3. How well does your engine do vs a fixed stock allocation based on trend-statistics computed on the whole time window (i.e., compared to a fixed optimal portfolio computed with mean/std values you don't have access to, but which isn't allowed to change its choice. what's the regret if you are familiar with online learning)


Thank you for appreciating the article; I tried to disclose all that I could!

1. Yes, I did put my own money in it (low 6 figures).

2. It went as described in the article - for the capital I allocated to Didact, I beat the market (SPY) by ~20% since inception.

3. If I understand your question correctly, this would be the equivalent of the payoff on an optimal lookback option (https://en.wikipedia.org/wiki/Lookback_option). I haven't actually done that analysis, but it sounds like a nice idea.


>2. It went as described in the article - for the capital I allocated to Didact, I beat the market (SPY) by ~20% since inception.

This seems extremely hard to believe. You should be running a multi-billion $ Quant fund if this is the case. The idea that you would try to push this as a newsletter rather than just taking investor money and becoming a billionaire literally makes the story seem farcical.


It is very easy to believe.

I could have flipped a coin, gone long or short at beginning of this year.

I would have had a 50% chance of outperforming the market by 40% this year (given it is down roughly 20%).


Right. The difficult part is doing it consistently.


>You should be running a multi-billion $ Quant fund if this is the case.

You seem to underestimate the level of effort and rigor required to achieve this level of capital allocation. In contrast, beating the market by 20% is table stakes. Folks in the industry do it all the time; the difference here simply is that I built an ML-powered engine to do it systematically.


Starting a hedge fund is a lot harder than beating the market by 20%.
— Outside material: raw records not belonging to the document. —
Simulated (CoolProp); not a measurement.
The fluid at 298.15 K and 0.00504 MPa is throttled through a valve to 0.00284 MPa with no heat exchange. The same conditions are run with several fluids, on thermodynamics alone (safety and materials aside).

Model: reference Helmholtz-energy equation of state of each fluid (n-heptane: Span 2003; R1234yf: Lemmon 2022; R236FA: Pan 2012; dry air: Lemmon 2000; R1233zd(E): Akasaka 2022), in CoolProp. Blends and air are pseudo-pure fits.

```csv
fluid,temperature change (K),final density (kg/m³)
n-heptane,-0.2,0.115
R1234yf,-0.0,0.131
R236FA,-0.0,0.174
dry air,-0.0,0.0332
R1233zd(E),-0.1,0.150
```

I've spent the last few years helping to launch a quant fund, so I have a sense of what institutional investors look for. I'm impressed with the thought and hard work that went into Didact, but this guy never had a shot of attracting interest from the types of institutional investors who fund large quant funds.

The strategy has a 18% correlation to SPY, so "beating the market" is the wrong benchmark. The proper reference point is probably 0, when correlation is that low it shouldn't matter much whether the market's up or down.

The strategy had 14% return and .82 Sharpe ratio, so 17% vol. That's bad. With large asset levels and a long track record a Sharpe of 1 might be OK, for 1 year with minimal assets a Sharpe less than 2 isn't necessarily that impressive.

Another huge issue: this strategy was run with less than $1mm. It would certainly perform worse at higher asset levels as market impact becomes meaningful, the only question is how much worse.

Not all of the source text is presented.